US New Vehicle Inventory: December 2025

U.S. new-vehicle inventory tightened at the start of January 2026, falling -8% MoM to 2.77M units and -4.8% YoY, pushing days’ supply down to 76 amid strong year-end sales.

  • Total new-vehicle inventory stood at 2.77M units as of Jan. 1, 2026, with days’ supply at 76, down sharply from 92 days one month earlier, indicating a meaningful drawdown in dealer stock.

  • Inventory declined from a revised ~3.0M units in early December to ~2.8M in early January (nearly -8% MoM), described as the steepest MoM contraction in recent memory.

  • The report attributes the inventory tightening to a mix of strong December selling, aggressive year-end incentives on remaining 2025 models and lingering EV inventory, and restrained 2026 model releases to support pricing power.

  • Average listing prices rose to $50,465 (+1.2% YoY) and increased through late December, ending the month +2.2% above November, signaling continued upward pressure on advertised prices.

  • Brand inventory dispersion remained wide: Lexus and Toyota were cited at very lean 28 and 33 days’ supply, respectively, while Honda was at 49 days and Land Rover at 42 days, indicating faster inventory turnover at these brands.

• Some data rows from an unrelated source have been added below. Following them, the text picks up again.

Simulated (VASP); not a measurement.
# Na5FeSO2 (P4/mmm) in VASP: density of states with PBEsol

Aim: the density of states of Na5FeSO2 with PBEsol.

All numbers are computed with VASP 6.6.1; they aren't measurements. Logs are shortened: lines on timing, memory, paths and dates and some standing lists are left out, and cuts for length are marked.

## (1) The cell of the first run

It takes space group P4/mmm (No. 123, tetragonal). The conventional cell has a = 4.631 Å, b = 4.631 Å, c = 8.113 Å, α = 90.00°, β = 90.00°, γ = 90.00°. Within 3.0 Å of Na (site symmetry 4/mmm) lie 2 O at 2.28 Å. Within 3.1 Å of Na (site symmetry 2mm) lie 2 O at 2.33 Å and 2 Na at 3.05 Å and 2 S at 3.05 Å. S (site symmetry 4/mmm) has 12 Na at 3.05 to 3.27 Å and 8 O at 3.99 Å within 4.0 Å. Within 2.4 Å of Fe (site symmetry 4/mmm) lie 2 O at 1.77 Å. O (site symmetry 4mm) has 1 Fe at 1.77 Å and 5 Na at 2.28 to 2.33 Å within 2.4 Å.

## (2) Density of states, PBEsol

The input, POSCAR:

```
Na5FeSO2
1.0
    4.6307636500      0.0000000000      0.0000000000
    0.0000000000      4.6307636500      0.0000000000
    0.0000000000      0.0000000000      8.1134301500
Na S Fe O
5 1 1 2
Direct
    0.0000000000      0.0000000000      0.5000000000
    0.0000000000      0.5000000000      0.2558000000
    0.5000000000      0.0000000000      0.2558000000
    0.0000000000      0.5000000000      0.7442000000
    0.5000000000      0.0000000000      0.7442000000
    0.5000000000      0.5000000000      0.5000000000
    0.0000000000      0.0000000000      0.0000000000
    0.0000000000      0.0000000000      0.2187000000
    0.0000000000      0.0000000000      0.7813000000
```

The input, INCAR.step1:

  • On the high-inventory end, Chrysler was cited as more than twice the industry average, with Jeep at 130 days and Ram at 115 days; Volkswagen at 143 days and Lincoln at 133 days, reflecting slower-moving stock for several mainstream and Stellantis brands.

  • By price segment, vehicles under $40k were described as lingering longer, while luxury models above $75k turned fastest at 63 days’ supply, highlighting stronger relative demand at the high end versus more price-sensitive categories.